Airlines Moving Closer to Personalized Pricing for Airfare

The Airline Tariff Publishing Company, the company based out by Washington Dulles airport that collects and distributes airfares for the airline industry, announced at its annual Elevate Conference that it has “enhanced its model” for dynamic pricing, allowing airlines to move beyond existing pre-filed fares with more personalized prices.

Since airline deregulation no industry has done more to extract as much revenue out of each customer as possible for their ticket. When you go to the grocery store, a single product has a published price. There may be coupons available, and there are different competing brands, but the cost is known to whomever wishes to purchase the item.

The same airline seat on a given flight has many different prices, and those prices are changing all the time.

  • In 1977, just before deregulation but while the Civil Aeronautics Board was allowing experiments with price competition, American Airlines introduced the Super Saver fare. Initially on New York – California routes, it was expanded across their domestic route network in 1978 and the airline introduced ‘Ultimate Super Saver’ in 1985, discounting up to 70% to compete against new lower cost carriers that launched after deregulation.

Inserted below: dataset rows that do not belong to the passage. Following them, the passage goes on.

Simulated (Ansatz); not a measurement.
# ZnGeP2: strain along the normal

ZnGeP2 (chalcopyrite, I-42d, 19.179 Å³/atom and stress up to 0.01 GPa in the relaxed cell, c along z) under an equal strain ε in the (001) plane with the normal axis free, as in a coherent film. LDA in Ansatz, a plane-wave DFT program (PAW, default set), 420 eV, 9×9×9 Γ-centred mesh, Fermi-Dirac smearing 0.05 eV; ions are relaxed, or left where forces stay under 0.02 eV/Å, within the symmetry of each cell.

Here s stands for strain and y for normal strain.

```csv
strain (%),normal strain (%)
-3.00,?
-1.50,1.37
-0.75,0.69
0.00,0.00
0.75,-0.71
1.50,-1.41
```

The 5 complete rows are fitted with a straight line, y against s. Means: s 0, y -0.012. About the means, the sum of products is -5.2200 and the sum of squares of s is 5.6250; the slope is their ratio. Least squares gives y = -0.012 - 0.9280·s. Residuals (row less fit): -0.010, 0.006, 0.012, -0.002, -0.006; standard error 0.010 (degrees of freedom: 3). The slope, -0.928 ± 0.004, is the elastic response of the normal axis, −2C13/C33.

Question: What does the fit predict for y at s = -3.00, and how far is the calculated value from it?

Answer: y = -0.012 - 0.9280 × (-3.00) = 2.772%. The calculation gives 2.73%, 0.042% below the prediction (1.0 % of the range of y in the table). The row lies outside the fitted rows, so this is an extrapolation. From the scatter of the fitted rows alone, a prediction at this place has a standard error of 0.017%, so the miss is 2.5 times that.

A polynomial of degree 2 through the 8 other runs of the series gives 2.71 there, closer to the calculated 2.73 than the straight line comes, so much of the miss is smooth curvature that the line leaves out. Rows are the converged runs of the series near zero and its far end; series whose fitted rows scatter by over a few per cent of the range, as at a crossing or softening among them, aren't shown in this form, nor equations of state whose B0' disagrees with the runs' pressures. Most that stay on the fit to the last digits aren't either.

  • The American Airlines insight was that they could beat low cost carriers at their own game through revenue management. They could be a high fare business airline and a low fare airline by offering different prices to different customers.

  • Airlines used restrictions such as advance purchase requirements, change penalties, and Saturday night stay requirements to make cheap fares available to price sensitive travelers and still retain high margins on business customers who booked the most convenient flights at the last minute.

  • Low cost carriers undercut this strategy over the last dozen or so years, as one way fares often took on half the price of a roundtrip and the least expensive fares were available even close to departure. So airlines developed ‘basic economy’ fares to segment business from leisure travelers.

However there’s still potential to squeeze customers for incremental revenue. Put another way, any time you buy an airline ticket you value the ticket more than the money it costs. Often times you even get a deal. A deal is when you got a cheap fare that you’d have been willing to pay more for. As advanced the techniques are airlines use to get each customer to pay the most money possible, there’s frequently money left on the table.

The most valuable personal information is why a customer clicks or transacts with a brand and that information is hidden inside of the best marketing databases.

You don’t have an established set of price levels. Instead, when a traveler shops, you determine the price by selecting it from a continuous range of possible values.

At hotel chains the real insights come from behavioral models: Are you someone that will usually extend a business trip through the weekend if the hotel rate drops to $150? What if breakfast is included? Will you buy up to a higher room category – a better view – for an extra $20 but not an extra $50? Is your spouse the real decision-maker?

ATPCO is working to help airlines use these sorts of models, and they say that with personalized pricing conversion of customers searching for airfare can go up 50%, driving a 10% increase in revenue. Today they’re working on projects like this with at least 88 different organizations.

Customer Relationship Management (CRM) focuses on tracking customer behavior in order to understand and market to customer long-term value. Rather than managing only very broad segmentations, the application of CRM to Revenue Management results in the ability to price at a more granular level: the level of “who is asking.”

Personalization was historically achieved by point-of-sale control and some customized benefits for frequent flyers as a group; however, airlines are contemplating and implementing even further personalization of pricing and product based on customer value and other characteristics. This can be achieved today by leveraging data from CRM systems to drive dynamic pricing by customizing the components of a bundle, as well as the price of a bundle, in a manner similar to how dynamic availability using fare levels operates today.

Research has also suggested that a revenue management methodology that determines availability based on the additional criteria of customer long-term value can result in better customer loyalty and increased revenue.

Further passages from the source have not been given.